11/21/2012 03:22 pm ET Updated Jan 21, 2013

The Generals' Affairs Shouldn't Surprise Christians

Perhaps it should not come as much of a surprise to any of us. You take strong men and put them in foreign countries, away from their wives, for a long time. You add an attractive woman as a constant companion. Unfortunately stuff happens. Then add a major touch of jealousy and things get out of hand. Suddenly things have really gotten complicated with e-mails from another general to another woman. The question of financial benefits, "questionable loans," lobbyist influence have all been brought to the surface. It is not our finest hour. And suddenly there are issues at other bases of sexual misconduct.

It is one of the fringe benefits of the orthodox historic Christian faith that one is not surprised or shocked by these revelations. Within the historic Christian faith there is the acknowledgement that we are all sinners. "There is none righteous, no, not one." We have all sinned. We all have within us that troubling combination of "partly saint and partly sinner." When these kinds of secrets become known we are not shocked or surprised. We know that even the best of our breed has within her these forces that work to her destruction. Each of us has within us the best of intentions. Each of us has a "dark side" that emerges in different ways. The Generals acted out their urges in one way, maybe others express them in reading "Fifty Shades of Gray." The dark side comes out in some by selling bonds they know are junk. Some allow their greed to steal an idea from an inventor and get it made in China. The historic Christian faith knows that we are all sinners and do the evil that we would not really want to do. The historic Christian faith knows that. There are versions of the Christian faith now that never talk about sin and evil.

We are not surprised by such affairs. We are saddened by them. We regret that they happened. We mourn for the family, the wives, the children, the co-workers who are disappointed by the actions of their husbands, fathers and leaders.

The fact that we see the sinfulness of others ought to remind us again of our own sinful nature, our own potential for such actions and evoke from us a little humility and compassion for all. There is the story of Jesus and the woman caught in adultery in which Jesus suggests that the person without sin cast the first stone. No one threw a stone. They all were condemned by their own past. (Incidentally, where was the man in that affair? The woman was caught in the act of adultery, where was the man at this trial. The man was supposed to be stoned as well when caught in adultery in that society.) Certainly there will be consequences for the affairs, for these relationships that have gotten out of hand.

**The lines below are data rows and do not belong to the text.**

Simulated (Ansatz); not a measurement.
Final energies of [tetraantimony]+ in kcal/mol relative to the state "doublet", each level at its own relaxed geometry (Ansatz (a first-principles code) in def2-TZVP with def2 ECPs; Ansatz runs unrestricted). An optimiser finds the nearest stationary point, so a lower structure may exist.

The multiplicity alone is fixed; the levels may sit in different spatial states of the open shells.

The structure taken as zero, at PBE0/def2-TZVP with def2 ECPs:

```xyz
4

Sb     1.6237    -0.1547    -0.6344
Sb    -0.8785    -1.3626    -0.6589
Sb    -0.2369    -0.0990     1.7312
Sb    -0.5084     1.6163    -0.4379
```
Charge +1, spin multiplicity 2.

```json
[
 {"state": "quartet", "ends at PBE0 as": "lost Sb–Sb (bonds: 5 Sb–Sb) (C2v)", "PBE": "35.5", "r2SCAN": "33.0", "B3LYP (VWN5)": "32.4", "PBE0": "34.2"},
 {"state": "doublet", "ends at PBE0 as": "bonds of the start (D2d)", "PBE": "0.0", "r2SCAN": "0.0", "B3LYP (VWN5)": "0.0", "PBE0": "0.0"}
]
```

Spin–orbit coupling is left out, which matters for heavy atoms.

There is a world of different between a Bernie Madoff and his evil and these sexual activities. There are levels of harm that result from the various behaviors. We do not know the full harm that may have been done in these affairs. But those of us of the historic Christian faith are not shocked nor surprised by these revelations. And there is no righteous condemnation of these human beings. We can hope there is a way to redeem the future for them and for those affect by these events.